If a collection is being sharded with a hashed shard key, the initially created chunks are balanced across the shards immediately as part of the shardCollection command (independent of the balancer). The intention was to only balance empty chunks, i.e. if the collection did not contain any documents yet. This bug moves the initial chunks even if the collection already contains documents.
The immediate balancing of initial chunks has the following undesireable effects:
- It unexpectedly moves potentially large amounts of data, which can have a noticeable impact on the cluster due to increased load on network and disks.
- The initial chunks are moved whether the balancer is enabled or not, and regardless of a defined balancer window.
- The shardCollection command silently waits for the initial chunk moves to finish, and may appear to be stalled during that time.
Forcefully aborting the shardCollection command can leave the meta-data of the sharded collection in an undefined state.
Increasing the number of initial chunks (with the numInitialChunks option) causes more chunks to be moved and therefore aggravates the issue.

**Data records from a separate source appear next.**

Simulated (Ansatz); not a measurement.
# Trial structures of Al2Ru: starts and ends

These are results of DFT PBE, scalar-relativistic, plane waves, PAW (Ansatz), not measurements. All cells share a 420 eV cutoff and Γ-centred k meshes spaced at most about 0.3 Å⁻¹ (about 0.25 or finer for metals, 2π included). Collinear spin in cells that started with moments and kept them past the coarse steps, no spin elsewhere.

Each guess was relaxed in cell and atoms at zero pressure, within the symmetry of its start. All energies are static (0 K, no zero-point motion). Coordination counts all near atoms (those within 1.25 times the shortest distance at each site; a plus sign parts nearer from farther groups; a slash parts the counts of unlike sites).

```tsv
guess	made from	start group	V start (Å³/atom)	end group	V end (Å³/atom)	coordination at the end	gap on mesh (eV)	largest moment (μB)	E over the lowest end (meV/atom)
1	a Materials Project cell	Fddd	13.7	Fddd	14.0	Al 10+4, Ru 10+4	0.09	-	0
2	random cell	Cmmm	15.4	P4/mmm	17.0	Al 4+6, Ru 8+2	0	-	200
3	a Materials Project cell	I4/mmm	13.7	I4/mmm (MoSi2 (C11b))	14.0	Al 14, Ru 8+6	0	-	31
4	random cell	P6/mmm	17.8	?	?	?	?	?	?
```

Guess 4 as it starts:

The fix is to only trigger the initial chunk move logic if the collection is empty.
To work around the issue, only shard collections (on a hashed shard key) if they are empty. If you need to shard a non-empty collection, keep the number of initial chunks to the default, which is 2 for each shard.
The fix is included in the 2.4.10 production release and the 2.5.5 development release, which evolves into the 2.6.0 production release.